This edition is sponsored by Cru
Hello, fellow wayfarers … How the image of a gambling app in a sports bar changed the way I think about what’s happening to the church … What Karen Swallow Prior told me about how she thinks about childlessness and fruitfulness … Why a John the Baptist picture helps me combat cynicism … Where a Desert Island Playlist showed up in the comeback of a recovering addict … A Desert Island Bookshelf from within the land of Rock City and Ruby Falls … This is this week’s Moore to the Point.
Against the Casinofication of the Church
Sometimes a guest says something that goes by in the moment but that I can’t stop thinking about later. Earlier this week, I recorded a conversation with McKay Coppins of The Atlantic about his essay on what it was like to spend a year doing online sports gambling. You can listen to our conversation next week on my podcast, but what kept me up at night had little to do with the question of betting and much to do with what Coppins calls “the casinofication of everything.” What he described sounds eerily familiar to the most un-casino-like setting of all—the church.
Coppins said part of the problem in American life is that the authority figures making decisions—from senators to parents—don’t really understand what gambling is now. Some of them think of it as lonely old women playing slot machines in casinos on the Las Vegas Strip or, more benignly, as a couple of coworkers betting $100 that the Timberwolves will beat the Nuggets. The latter example is one of the reasons professional sports owners believe online gambling is good for their business: People get even more invested in their teams’ wins and losses if they have, as the cliché goes, skin in the game.
The problem, Coppins notes, is that the algorithmic nature of online betting actually changes the game. He told me to imagine a sports bar full of people watching a game. They are sharing an experience as they cheer for their team or boo for the opponent. Even in loss, there’s community as the group collectively groans. That’s true even if the crowd is made up of fans of opposing teams. Their jeering over such rivalries is itself a kind of bonding.
But with the onset of online gambling, Coppins told me, the guy on the barstool is not really looking at those around him or even at the television overhead. He’s on his phone. And what he’s betting on isn’t typically about who wins and who loses or even about point spreads alone: His bets are on an almost-uncountable variety of small, random acts in the game. The sports bar might be full of people cheering for the same team, but they’re playing different games.

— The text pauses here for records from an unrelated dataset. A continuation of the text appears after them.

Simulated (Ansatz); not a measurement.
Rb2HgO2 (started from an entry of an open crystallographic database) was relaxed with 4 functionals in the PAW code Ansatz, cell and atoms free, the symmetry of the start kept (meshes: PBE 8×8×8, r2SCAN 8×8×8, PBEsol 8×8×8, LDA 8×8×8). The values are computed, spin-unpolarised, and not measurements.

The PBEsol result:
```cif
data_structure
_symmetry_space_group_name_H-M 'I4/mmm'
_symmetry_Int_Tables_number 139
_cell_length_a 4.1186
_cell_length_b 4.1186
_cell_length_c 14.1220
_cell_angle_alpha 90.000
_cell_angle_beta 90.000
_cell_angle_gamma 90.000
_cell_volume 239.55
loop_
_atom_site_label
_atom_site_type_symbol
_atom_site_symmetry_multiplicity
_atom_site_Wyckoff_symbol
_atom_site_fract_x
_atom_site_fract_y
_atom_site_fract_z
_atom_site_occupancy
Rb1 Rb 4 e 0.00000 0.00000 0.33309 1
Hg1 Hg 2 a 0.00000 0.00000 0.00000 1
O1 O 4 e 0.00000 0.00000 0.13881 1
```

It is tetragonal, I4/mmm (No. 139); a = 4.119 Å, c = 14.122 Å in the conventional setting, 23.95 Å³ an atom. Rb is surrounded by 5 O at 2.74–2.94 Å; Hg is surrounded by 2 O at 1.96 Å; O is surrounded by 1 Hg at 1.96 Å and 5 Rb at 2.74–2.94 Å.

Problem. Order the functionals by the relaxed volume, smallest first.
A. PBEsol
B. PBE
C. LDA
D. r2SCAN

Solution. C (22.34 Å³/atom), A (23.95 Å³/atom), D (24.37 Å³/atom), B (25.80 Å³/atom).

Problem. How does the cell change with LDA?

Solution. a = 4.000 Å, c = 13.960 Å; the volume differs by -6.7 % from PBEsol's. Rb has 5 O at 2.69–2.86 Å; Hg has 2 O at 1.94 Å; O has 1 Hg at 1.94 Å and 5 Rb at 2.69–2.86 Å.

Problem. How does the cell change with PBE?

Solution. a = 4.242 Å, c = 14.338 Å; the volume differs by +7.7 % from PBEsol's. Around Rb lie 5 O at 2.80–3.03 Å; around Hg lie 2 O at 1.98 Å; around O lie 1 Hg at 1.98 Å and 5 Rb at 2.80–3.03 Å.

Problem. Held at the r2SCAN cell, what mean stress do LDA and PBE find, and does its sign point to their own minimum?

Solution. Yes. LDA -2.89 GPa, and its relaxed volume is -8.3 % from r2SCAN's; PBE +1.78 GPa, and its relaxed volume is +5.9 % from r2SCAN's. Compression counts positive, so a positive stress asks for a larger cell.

When Coppins describes the “casinofication” of everything, he points to the ways betting markets are now about, almost literally, everything. You can bet on whether a Venezuelan drug boat will be blown up between May 1 and May 10. You can bet on whether Tom Holland and Zendaya will split up in 2027. You can bet on whether famine will hit North Korea by winter. And on and on.
That doesn’t mean the gambler will care about those situations in and of themselves—people who bet against famine aren’t typically motivated to work on world hunger. It means the person will be invested in his or her own interests.
Casinofication breaks down community. If I’m playing my own secret, individual game, then I’m separated from the very thing the teams are meant to do—connect people in shared appreciation for the art of the game or in shared belonging to the same hometown. That’s why what seems to be a short-term win for a team’s owners is a long-term loss. It raises the apparent stakes while lowering the real ones. Corporations think betting will make young men care more about sports, but they’re actually severing them from the communities that would have made them care about sports for a lifetime.
Coppins writes in his essay about how his growing obsession with his gambling app brought out something in him he never expected: personal hatred. When a player he had bet on fumbled the ball, Coppins felt a visceral rage and then noticed that he was critical, from that point on, of everything the player did—the way he talked at the postgame press conference, even the way he walked up to the end zone. Coppins hated this player he had never met—not for the way his playing had disappointed the group of fans but for the way he had personally cost Coppins. He could see in his own psyche how his affections were being algorithmically reordered without his consent.
In that way, the individual replaces the community, and the individual is eroded too. After all, as Coppins and I discussed in our conversation, 11- to 14-year-old boys are seeing floods of ads and, more importantly, are allowed to win when they do play. Their losing is not in the companies’ interest at first. They want a bettor to experience the dopamine rush of winning—and winning really big—until the dopamine rush is the thing he’s chasing. Not the sport, not the team, not even money. He thinks that he’s a winner—that his knowledge or skill or even luck is better than other people’s—without ever knowing that behind all of that are some faceless guys in suits who don’t care about him or the team or the game.
Very few people (I hope) are betting on what praise songs they will sing at church this Sunday or how many weeks the sermon series on Philippians will go or how many infants will cry during the baby dedication. But that doesn’t mean we are safe from the casinofication around us. In fact, we are—all of us—in danger of having already accommodated to it.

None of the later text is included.